Review: Us


On vacation with her husband (Winston Duke) and kids at the beach, Lupita Nyong’o encounters some creepy intruders and troubling issues from her childhood. Elisabeth Moss plays the mother of another vacationing family.



Jordan Peele’s feature-length directorial debut “Get Out” won over both audiences and critics. A somewhat rare African-American horror/sci-fi flick, I was ever-so slightly less impressed by it than its biggest admirers, but nonetheless thought it was an enjoyable, absolutely insane film and I couldn’t wait to see what Peele came up with next. Well, he’s given us this 2019 doppelganger horror/thriller. It’s an exceptionally silly, exceptionally disappointing experience that I probably liked even less than a lot of critics and moviegoers seemed to (It’s been championed by some, but far more divisive than “Get Out”). The opening scene is an effective build of atmosphere, through lighting, camera placement, the use of sound and silence etc, but it’s all downhill after that. This one’s actually quite lousy.
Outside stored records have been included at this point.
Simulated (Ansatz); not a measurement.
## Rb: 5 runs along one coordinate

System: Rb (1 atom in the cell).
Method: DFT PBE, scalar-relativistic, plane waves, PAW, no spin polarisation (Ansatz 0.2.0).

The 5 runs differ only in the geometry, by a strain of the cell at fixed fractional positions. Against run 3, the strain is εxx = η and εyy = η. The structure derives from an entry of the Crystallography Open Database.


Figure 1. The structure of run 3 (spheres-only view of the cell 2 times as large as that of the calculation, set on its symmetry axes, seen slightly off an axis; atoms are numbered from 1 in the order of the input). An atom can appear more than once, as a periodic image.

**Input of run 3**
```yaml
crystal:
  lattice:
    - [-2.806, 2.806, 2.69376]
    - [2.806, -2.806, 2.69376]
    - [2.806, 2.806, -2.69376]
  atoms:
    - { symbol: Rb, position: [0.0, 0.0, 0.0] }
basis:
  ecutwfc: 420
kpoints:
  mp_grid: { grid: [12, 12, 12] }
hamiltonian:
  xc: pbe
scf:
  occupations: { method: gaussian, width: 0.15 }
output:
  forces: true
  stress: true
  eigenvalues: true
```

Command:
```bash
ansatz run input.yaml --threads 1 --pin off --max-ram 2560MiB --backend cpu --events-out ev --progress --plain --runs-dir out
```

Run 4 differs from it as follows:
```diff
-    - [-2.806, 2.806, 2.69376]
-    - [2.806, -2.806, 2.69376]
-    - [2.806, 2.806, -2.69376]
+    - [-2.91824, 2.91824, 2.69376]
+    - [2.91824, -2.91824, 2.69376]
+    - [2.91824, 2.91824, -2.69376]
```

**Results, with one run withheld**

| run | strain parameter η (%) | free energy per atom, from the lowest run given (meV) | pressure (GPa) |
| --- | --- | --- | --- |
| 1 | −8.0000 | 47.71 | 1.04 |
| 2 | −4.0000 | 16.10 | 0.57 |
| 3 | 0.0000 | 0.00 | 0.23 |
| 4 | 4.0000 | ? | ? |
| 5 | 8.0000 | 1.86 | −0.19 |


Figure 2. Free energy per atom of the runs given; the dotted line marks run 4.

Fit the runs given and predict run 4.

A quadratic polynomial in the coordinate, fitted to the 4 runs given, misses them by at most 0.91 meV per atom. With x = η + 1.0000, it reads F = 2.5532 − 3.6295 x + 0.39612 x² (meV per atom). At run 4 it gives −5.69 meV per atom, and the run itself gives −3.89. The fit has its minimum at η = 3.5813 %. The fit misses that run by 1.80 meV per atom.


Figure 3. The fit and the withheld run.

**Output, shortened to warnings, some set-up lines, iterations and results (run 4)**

A mixture of “The Strangers” and “Invasion of the Body Snatchers”, I found this film irritating, unlikeable and frankly not particularly well-performed. Lupita Nyong’o in particular was a constant unsubtle irritation in the lead, playing a character who I just never got around to liking from moment one. Post-traumatic stress or not (and we find out eventually whether it’s one or the other), the character and/or performance to me was entirely miserable and bug-eyed to a histrionic degree. Part of that is Peele’s fault, as he has Nyong’o talk early and often about being uneasy about something and supposedly seeing signs. Yet we’re never shown what those signs are, thus it just seems like she’s ‘nucking futs’ to an unreasonable degree. We need to have an understanding, unless you just want us to think she’s a psycho. Then again, I’m not entirely certain we’re given a clear picture of just what this doppelganger thing is all about. At first it just appears to be about Nyong’o and her PTSD thing (whatever it is, I’m just calling it PTSD), but by the end other people seem to have doppelgangers too. Worse, after being an hour into this situation, Nyong’o is suddenly an expert on this phenomenon? Really? The ending somewhat gives an explanation for that, but it really just comes off as Peele continually trying to pull the rug out from under us, like a wannabe Shyamalan with a twist ending merely for the sake of it rather than a well thought out, organic piece of the fabric of the story. Peele never satisfactorily figures it all out on screen in any way that really made sense, at least to this admittedly dense viewer. Whatever he was trying to do here (I get that the theme is rich vs. poor, but I wasn’t entirely under the impression that the central family were above upper middle class at best), he’s not very good at it. Most of the other characters and performances are rather off-putting, too with Elizabeth Moss yet again showing that she should stick to the small-screen. For some reason, in movies she comes across as both hammy and somewhat curiously shrunken at the same time.



The majority of the first half of the film seems designed by the writer-director to keep you on edge with incessant chatter and noise, but surely not to the point where you start to contemplate giving up on the film. Peele has completely overpitched this one, right down to having the doppelgangers speak in hokey, clichĂ©d manner that sounds like a severe case of laryngitis. It ends up pretty flat and uninvolving overall and about as frightening as “Goosebumps”. Also, the film has an agonisingly slow pace where after 30 minutes not a damn thing has happened after the first scene. It’s just an annoying family on holiday being annoying.



Lame, botched genre pic from Peele that made me appreciate “The Babadook” and “Hereditary” all the more, let alone Philip Kaufman’s outstanding 1978 version of “Invasion of the Body Snatchers”. The best thing in the entire film is hearing Minnie Riperton’s lovely ‘Les Fleurs’ over the end credits (a song truly unlike any other I’ve heard), and I’m not sure it even belongs anywhere near this film. Massive disappointment, nicely shot by Mike Gioulakis (Shyamalan’s “Split” and “Glass”), but I’m not sure Peele has worked out what he was trying to do here. As good as “Get Out” was, here Peele had me thinking maybe he’s not going to be a great director. Perhaps he’s just another guy who has seen a lot of horror movies he likes.